I have also noted a significant shift in those who persist in embracing misinformation. First it was that they were right, and I was wrong, ignorantly wrong. When it was proved that they were wrong, supremely wrong, their second line of defence became: what difference does it make? What’s in a name?

I see. When I am wrong, that name is important. When you are proved wrong, that name becomes unimportant.

Or they fell back on a faux democratic defence: the majority is wrong, so the majority wins. Names and surnames determined by majority referendum. To take part in it you need a doctor’s certificate that you are allergic to historical truth.

The bottom line seems to be: should we persist in pandering to ignorance? Should we camouflage our pig-headedness, once historical inaccuracy has been exposed, under the veil of collective memory?

For me, what is labelled collective memory may have some value at times, but not when it flies in the face of historically ascertained fact. No value at all.

If I have to choose between a fictional collective memory and an established historical fact, I would have very little hesitation. Sometimes I am tempted to consider collective memory a poor excuse for failure to do your homework properly.

A couple of instances to illustrate the negative value of collective memory:

Virtually every popular book on Malta, and every tourist guide, repeats the fable that the English knight, Sir Oliver Starkey, Latin secretary to de Valette, lies buried by the Grand Master’s side in the crypt of St John’s. This is historical nonsense. His ‘tombstone’ is no tombstone at all. It is a small marble tablet a British Governor put there in the 1830s to record the (true) fact that Starkey composed the epitaph on de Valette’s tomb.

Starkey is not buried there, and in no way does the marble in­scrip­tion claim he is. But that silly and totally untruthful legend that the British knight is buried in the crypt where only Grand Masters were laid to rest, has now grown to form part of the collective memory, repeated to the point of nausea.

So, should we violate the truth and repeat a lie because that lie now forms part of some ridiculously uninformed collective memory?

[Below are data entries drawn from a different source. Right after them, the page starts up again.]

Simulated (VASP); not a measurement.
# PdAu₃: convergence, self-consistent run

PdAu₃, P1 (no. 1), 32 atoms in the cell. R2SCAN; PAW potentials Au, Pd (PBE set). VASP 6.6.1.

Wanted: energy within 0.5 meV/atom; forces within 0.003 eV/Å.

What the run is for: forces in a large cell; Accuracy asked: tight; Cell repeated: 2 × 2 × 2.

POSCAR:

It is also undoubtedly part of some weird collective memory that Count Roger the Norman gave the Maltese their national colours. This sacred collective me­mory is nonsense, a pure invention which a patriotic do-gooder fab­ri­cated in 1841.

But it is now firmly entrenched in our collective memory. Which is to prevail, historical fiction or historical truth?

Of course, fiction, figments, fabrications have always had a shriller audience than documented truth.

Maybe we should immortalise this fiction on the pedestal of the Grand Master’s monument. Insult his identity and call it honouring his memory.